By Balance point I understand equal weight on both sides of a lever.
Various sources, including stackexchange threads use to treat 'mean' as 'balancing point'.
We want to place a fulcrum on the line so that the line doesn't tip due to the weights.
I took a simple data set to test this.
$1, 2, 3, 4, 5$
My data set without any kind of break down.
1 has less weight, 2 has more weight ...
I broken down the weights or values of each data into bar chart, like 1=1 weight 2=two 1 weights stacked on each other, so on.
Here first column = total weight 1
Second column = 1+1= total weight 2
and so on.
But it strikes shockingly, as the mean or average
$(1+2+3+4+5)/5 = 15/5 =3$ looks too off to be on the balance point.
Quite visibly, there are less blocks on the left side and more blocks on the right side. To 'balance' it, I have to choose a position that divides the blocks equally.
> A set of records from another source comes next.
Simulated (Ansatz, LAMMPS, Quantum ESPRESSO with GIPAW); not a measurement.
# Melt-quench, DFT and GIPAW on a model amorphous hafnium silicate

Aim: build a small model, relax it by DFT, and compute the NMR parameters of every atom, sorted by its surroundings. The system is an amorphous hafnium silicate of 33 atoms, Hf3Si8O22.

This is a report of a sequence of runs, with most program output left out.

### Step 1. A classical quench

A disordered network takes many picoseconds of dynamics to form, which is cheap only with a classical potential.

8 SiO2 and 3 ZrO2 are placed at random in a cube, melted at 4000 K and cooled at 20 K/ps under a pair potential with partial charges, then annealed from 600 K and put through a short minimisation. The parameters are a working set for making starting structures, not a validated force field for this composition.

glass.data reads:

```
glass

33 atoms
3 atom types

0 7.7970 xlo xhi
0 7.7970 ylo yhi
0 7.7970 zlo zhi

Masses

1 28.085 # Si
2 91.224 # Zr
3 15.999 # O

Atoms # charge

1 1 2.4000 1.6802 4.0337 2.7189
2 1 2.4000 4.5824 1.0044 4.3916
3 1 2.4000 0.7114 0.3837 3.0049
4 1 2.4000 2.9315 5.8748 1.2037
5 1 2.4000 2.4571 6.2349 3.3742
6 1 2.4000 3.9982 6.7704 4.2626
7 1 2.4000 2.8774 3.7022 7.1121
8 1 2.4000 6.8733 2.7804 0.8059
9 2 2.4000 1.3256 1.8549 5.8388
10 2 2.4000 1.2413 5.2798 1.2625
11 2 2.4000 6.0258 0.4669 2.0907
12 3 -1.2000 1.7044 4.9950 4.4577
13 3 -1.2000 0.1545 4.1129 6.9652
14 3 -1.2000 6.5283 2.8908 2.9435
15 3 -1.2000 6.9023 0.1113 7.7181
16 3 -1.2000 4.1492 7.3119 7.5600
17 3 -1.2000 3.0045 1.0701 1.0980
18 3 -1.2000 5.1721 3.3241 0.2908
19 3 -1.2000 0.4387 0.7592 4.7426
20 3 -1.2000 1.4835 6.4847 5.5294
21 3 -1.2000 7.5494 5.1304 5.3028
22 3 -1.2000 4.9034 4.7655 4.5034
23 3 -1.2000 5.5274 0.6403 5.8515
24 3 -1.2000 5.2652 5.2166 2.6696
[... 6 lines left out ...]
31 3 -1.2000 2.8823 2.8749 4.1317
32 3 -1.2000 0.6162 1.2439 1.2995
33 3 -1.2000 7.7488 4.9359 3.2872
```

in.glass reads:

I have made an attempt to find the balance point, just like arranging Lego blocks.
So my questions are:
a: What I am missing here? why I am failing to process 3 (mean) as the balance point?
b: in case the balance point is really different concept from mean, then is there really a name and an application of it? Is it an existing measurement of central tendency?




As mentioned in the comments, your first image shows the mean of the dataset $\{1,2,2,3,3,3,4,4,4,4,5,5,5,5,5\}$. This mean is greater than $3$, consistent with the "balancing point".
To find the mean of $\{1,2,3,4,5\}$, physically this is the same as having one piece of weight at each position $x=1,2,3,4,5$ only.
Physically the data $x$ are represented by torques applied at different $x$ positions, not of different weight/force. The frequencies of data, or the "weights" as in "weighted mean", are represented by different weight/force. The main mistake in your question is that you represent the data $x$ by both position and weight, and you scaled up the weight at each position incorrectly.
Let $\mu$ be where the weight balances, the position of the "balancing point". Consider the torque of the weights on each side, if the weight of each weight is $W$,
$$\begin{align*} (1-\mu)W+(2-\mu)W+(3-\mu)W+(4-\mu)W+(5-\mu)W &= 0\\ 1+2+3+4+5 &= 5\mu\\ \mu &= 3 \end{align*}$$
This $\mu$ is consistent with the actual mean, in this example $\mu = \dfrac{1+2+3+4+5}{5} = 3$.